DUESSELDORFf, Germany—Liquid silicone rubber is a key material used in new adaptive driving beam headlights, which automatically shine less light on occupied areas of the road and more light on unoccupied areas.
At the recent Silicone Elastomers World Summit in Duesseldorf, a materials supplier and a molding specialist gave a presentation on how to mold the complex LSR parts needed for the ADB matrix lenses.
Hannes Rieger, head of research and development at Oftering, Austria-based Elmet Elastomere Produktions und Dienstleistungs GmbH, a mold maker and LSR mixing and dosing equipment producer, prepared the presentation, which was given by Francois De Buyl, R&D and technical service and development manager at Midland, Mich.-based Dow Silicones.
LSR matrix lenses with integrated optical lens and light guide functions were first produced by Lippstadt, Germany-based Hella GmbH & Co. KG on the 2016 Mercedes-Benz E-Class car and later on the Porsche Panamera, molded by Nuremberg, Germany-based Optoflux GmbH with 84 light guides in three rows.
Meanwhile, advances in light control have enabled still fairly demanding, if not quite so complex, ADB matrix lens/lightguide parts with less than 84-pixel lightguide systems. These mostly two-row integrated high-beam and low-beam ADB lens/lightguide parts increasingly used as LSR optics have spread to other vehicles, with various examples seen in live demonstrations by injection molding machinery producers at various plastics industry trade fairs.
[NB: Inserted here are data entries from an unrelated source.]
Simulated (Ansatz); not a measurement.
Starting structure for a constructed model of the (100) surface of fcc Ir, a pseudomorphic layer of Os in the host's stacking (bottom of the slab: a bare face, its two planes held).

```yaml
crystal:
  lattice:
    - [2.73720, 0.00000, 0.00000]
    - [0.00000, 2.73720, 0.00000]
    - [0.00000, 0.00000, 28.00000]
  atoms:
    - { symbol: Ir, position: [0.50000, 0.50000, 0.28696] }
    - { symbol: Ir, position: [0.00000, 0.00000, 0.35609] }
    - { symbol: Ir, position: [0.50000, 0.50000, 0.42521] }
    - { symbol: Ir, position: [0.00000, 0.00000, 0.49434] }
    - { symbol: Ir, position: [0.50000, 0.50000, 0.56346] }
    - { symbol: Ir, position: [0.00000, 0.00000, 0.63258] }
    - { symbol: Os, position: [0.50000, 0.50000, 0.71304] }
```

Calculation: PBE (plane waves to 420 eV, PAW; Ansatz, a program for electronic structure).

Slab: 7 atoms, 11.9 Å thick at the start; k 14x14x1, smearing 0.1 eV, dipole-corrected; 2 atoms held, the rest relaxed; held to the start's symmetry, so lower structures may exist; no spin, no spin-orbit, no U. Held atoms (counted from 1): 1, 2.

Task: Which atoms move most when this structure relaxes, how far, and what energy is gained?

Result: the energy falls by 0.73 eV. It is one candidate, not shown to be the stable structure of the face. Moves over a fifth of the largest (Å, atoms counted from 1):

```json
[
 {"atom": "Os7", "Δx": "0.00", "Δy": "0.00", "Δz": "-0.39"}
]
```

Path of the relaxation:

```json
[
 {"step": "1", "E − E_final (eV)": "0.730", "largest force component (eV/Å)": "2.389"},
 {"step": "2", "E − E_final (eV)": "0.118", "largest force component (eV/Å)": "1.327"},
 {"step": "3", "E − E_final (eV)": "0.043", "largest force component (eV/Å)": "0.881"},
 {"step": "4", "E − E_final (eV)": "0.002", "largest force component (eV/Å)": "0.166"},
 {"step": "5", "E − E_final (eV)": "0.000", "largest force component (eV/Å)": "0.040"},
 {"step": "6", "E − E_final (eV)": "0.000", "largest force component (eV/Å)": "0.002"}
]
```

Such ADB optics now consist of 10-24 lightguides of 6-24 millimeters in length with four or more facets and with 2-15 mm thick out-coupling lens sections. Lightguide draft angles vary between 0.5º and 10º or more, Rieger said, pointing to stress-free demolding of such complex parts being facilitated with integrated side grip elements and use of vacuum end-of-arm tooling (EOAT) for part removal from the mold.